NASHUA/ANDOVER — The twentieth “Yankee Gathering,” the biennial convention of the New England Magic Collectors Association, took place this year in Nashua, on November 7, 8, and 9. Andover’s Richard Potter, who died almost 200 years ago, was featured prominently throughout the program.
The Guest of Honor this year was Robert Olson, a frequent visitor to Andover, who was celebrated as “’keeper of the flame’ for the first American-born professional magician of note, Richard Potter.” While working at Old Sturbridge Village as a young man, Olson was encouraged to create a reenactment of a nineteenth-century magic show. After a little research led him to Richard Potter, he carefully developed a Potter act, with tricks drawn almost entirely from Potter’s repertory.
Thus prepared, he “introduced Potter and historical conjuring to thousands and thousands of magicians and laypeople alike for well over 50 years.” As Andover residents will recall, Olson has performed here often ever since 1983, when he was the featured entertainer at the Andover Historical Society’s Inaugural Gala Celebration of its new home, the historic Potter Place Depot.
In keeping with the Richard Potter theme, the Friday evening program was entirely dedicated to African American Magicians. Featured speakers included “Ice” McDonald, a member of the Society of American Magicians Hall of Fame and the director/producer of a documentary movie about Black Magicians, Quiet Masters; and Andover resident John Hodgson, author of Richard Potter: America’s First Black Celebrity and several additional scholarly articles about Potter. The program concluded with Olson’s reenactment, in period costume, of Potter performing his “cutting the lace” trick, known by almost no other magicians today (Olson had to teach himself how to do it by studying the same 1780 magic book that Potter had consulted).

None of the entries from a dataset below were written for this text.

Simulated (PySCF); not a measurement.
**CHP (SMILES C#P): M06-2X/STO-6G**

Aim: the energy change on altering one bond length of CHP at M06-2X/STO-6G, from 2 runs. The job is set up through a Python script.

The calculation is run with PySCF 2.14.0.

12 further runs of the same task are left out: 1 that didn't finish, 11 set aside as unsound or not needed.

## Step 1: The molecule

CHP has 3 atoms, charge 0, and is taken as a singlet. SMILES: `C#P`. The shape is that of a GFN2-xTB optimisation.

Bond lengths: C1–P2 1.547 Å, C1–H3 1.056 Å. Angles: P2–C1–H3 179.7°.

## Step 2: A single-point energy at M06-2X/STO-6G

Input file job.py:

On Sunday morning, a few magicians from the Yankee Gathering made a pilgrimage to Andover to pay their respects to Richard Potter. They visited Richard and Sally Potter’s graves and the Potter homestead in Potter Place; the grave in the Old Center Cemetery of the Potters’ first child, Henry M., who died in 1816 in a farm accident at the age of seven; and the nearby State Historical Marker for Potter Place on Main Street.